Jeffrey Tayler’s(Morocco) IN PUTIN’S FOOTSTEPS

Thanks to the ‘heads up’ of Marian Beil (Ethiopia 1962-64)

 

 

IN PUTIN’S FOOTSTEPS: Searching for the Soul of an Empire Across Russia’s Eleven Time Zones
St. Martin’s Press
By Nina Khrushcheva and Jeffrey Tayler (Morocco 1988-90)
320 pages
February 19, 2019
$18.89 (hardback); $14.99 (Kindle); $24.60 (Audio CD)

 

 

From the Book Section of The New York Times Summer Travel

Nina Khrushcheva and Jeffrey Tayler’s fascinating account of their travels in 2017 between Kamchatka and Kaliningrad. In its pages, you’ll learn that you can see China quite clearly from Russia in the harbor city of Blagoveshchensk, six time zones east of Moscow and 500 yards across the Amur River from the Chinese city of Heihe. Ferries transport Chinese and Russian traders back and forth daily. Khrushcheva made that shuttle trip and does not recommend it — the pushing and shoving and rude border control brought her to tears.
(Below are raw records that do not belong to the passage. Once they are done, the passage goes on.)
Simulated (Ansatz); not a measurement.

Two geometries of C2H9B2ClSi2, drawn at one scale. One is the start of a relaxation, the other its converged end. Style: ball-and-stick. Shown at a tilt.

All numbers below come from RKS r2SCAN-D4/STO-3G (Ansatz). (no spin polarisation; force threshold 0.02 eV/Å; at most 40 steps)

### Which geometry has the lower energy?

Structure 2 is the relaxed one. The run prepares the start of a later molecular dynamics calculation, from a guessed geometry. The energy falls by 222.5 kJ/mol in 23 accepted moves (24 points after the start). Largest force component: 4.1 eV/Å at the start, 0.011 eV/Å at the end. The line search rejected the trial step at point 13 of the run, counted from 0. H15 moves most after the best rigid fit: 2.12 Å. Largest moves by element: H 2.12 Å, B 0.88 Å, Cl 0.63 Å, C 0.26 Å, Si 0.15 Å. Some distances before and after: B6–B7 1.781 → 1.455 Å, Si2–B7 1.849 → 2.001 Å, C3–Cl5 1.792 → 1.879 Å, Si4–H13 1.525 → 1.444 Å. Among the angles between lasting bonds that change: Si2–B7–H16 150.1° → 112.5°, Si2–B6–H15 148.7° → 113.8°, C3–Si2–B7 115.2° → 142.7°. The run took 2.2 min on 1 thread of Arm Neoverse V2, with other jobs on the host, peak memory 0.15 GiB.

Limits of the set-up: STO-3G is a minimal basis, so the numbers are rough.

Khrushcheva (a granddaughter of Nikita Khrushchev), who teaches at the New School (as do I, though we’ve never met), collaborated with Tayler, an American journalist who lives in Moscow and is married to a Russian, to write this book. They were inspired by a suggestion Vladimir Putin floated during the first year of his presidency: that he should fly across the Russian Federation one New Year’s Eve, making pit stops at midnight local time in all 11 time zones to “show our nation’s greatness, our riches, the diversity of our Mother Russia, our unity, our worth.” The authors sample that diversity and report back. Exploring dozens of points along the 6,000-mile-long Trans-Siberian Railway and beyond, they find contemporary evidence of a revival of national pride, not unmixed with habitual Slavic cynicism and resignation. As one contemporary joke they cite goes, “Before you make fun of children who believe in Santa Claus, please remember that there are people who believe that the president and the government take care of them.”

The double-headed eagle, a czarist symbol suppressed during Soviet times, now replaces the Communist red star in many city squares, along with cult-of-personality-style portraits of Putin. The triumphant cry “Crimea is ours!,” referring to Putin’s 2014 annexation of Crimea, met the authors in many places, reflecting, they thought, “feelings of insecurity and superiority all at once.” Their book delivers a unified impression of a “coherently incoherent” Russia. They bring fresh eyes to cities that usually get too little attention and share fascinating revelations. Who knew that the city of Yakutsk held the world’s only woolly mammoth museum, or that its icy river Lena inspired the young Vladimir Ilyich Ulyanov to mint his nom de révolution, Lenin? They knew.

A contributing editor at The Atlantic and the New York Times Notable author of Facing the Congo, Angry Wind, and River of No Reprieve among others, Jeffrey Tayler ( has reported on Russia and the former Soviet Union for Foreign Policy, Harper’s Magazine, Conde Nast Traveler, National Geographic, and more. He lives in Moscow.

Nina Khrushcheva is the author of Imagining Nabokov and The Lost Khrushchev, and a Professor of International Affairs at New School University, and a member of the Council on Foreign Relations. Her work has appeared in Newsweek, The New York Times, The Wall Street Journal, The Financial Times among others.